NEW YORK, Feb 2 (Reuters Breakingviews) - If David Solomon is taking the blame for the demise of Goldman Sachs’ (GS.N) upstart digital bank, it’s partly by accident. Almost all the other executives who publicly championed the project known as “Marcus by Goldman Sachs” departed the $120 billion Wall Street bank long ago. Even so, with the firm now on the back foot, and Solomon’s pay last year cut by 30%,it falls to the boss to try and recover lost ground.
Being a consumer bank was a good idea when Goldman’s leaders cooked it up eight years ago. They already had a banking licence, a huge balance sheet, and experience dealing with finnicky regulators. By offering unsecured loans and savings accounts, then-finance chief Marty Chavez explained in 2017, Goldman could make a return on equity in the mid-teens, more than enough to justify its investment.

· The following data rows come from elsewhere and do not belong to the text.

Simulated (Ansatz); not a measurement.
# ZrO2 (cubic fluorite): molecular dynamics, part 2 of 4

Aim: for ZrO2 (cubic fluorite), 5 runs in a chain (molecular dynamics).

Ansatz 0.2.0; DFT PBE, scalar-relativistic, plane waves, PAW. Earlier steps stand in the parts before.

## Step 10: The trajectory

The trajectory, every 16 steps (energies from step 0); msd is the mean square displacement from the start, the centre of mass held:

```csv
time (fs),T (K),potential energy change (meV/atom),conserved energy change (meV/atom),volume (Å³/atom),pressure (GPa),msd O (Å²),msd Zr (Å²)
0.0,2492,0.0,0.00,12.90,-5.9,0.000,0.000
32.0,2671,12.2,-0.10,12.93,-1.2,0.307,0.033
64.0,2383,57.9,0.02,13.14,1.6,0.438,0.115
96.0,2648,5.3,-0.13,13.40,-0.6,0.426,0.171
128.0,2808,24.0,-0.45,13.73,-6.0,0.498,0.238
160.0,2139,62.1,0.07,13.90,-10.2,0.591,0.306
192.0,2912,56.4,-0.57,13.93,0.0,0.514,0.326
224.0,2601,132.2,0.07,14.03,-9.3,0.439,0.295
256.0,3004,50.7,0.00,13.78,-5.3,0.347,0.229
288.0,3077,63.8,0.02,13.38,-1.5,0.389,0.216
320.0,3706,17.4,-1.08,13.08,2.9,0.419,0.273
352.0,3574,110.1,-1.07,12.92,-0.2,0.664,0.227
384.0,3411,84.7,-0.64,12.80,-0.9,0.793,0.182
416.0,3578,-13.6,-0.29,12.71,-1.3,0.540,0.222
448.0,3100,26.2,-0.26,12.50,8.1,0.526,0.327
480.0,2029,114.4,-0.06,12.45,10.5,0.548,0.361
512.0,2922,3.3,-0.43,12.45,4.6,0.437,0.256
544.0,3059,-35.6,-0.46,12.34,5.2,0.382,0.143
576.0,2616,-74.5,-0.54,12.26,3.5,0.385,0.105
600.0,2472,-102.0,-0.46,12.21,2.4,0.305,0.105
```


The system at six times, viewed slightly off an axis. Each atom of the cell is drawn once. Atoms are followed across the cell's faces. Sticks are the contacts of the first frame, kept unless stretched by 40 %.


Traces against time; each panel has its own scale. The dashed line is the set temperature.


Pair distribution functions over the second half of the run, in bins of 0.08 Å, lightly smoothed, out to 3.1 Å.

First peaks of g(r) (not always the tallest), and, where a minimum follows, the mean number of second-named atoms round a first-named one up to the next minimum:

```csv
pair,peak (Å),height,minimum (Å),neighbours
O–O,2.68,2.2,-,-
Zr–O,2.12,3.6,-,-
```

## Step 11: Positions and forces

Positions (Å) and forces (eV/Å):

Fast forward to 2023, and consumer banking is still highly lucrative. The giant retail arms of JPMorgan (JPM.N) and Bank of America (BAC.N) both make a return on equity of around 35%. Yet Goldman last month shelved its bid to be a retail powerhouse. It will stick to running credit cards for companies such as Apple (AAPL.O) and General Motors (GM.N), offering online savings products and making buy-now-pay-later loans. The long-awaited Marcus checking account will only be available for VIPs. Solomon calls this a “narrowing.” Really, it’s a climbdown.
The roots of Goldman’s failure are the same as its initial success: people. Lloyd Blankfein, who as Solomon’s predecessor launched Marcus, recognized that Goldman bankers weren’t experts in consumer finance. So he brought in specialists like former Discover Financial Services (DFS.N) executive Harit Talwar, to join long-term Goldman folks like Stephen Scherr, later the firm’s chief financial officer, and Omer Ismail. They got capital, Goldman’s risk and compliance apparatus, and freedom to try new things, including wearing Converse sneakers to work.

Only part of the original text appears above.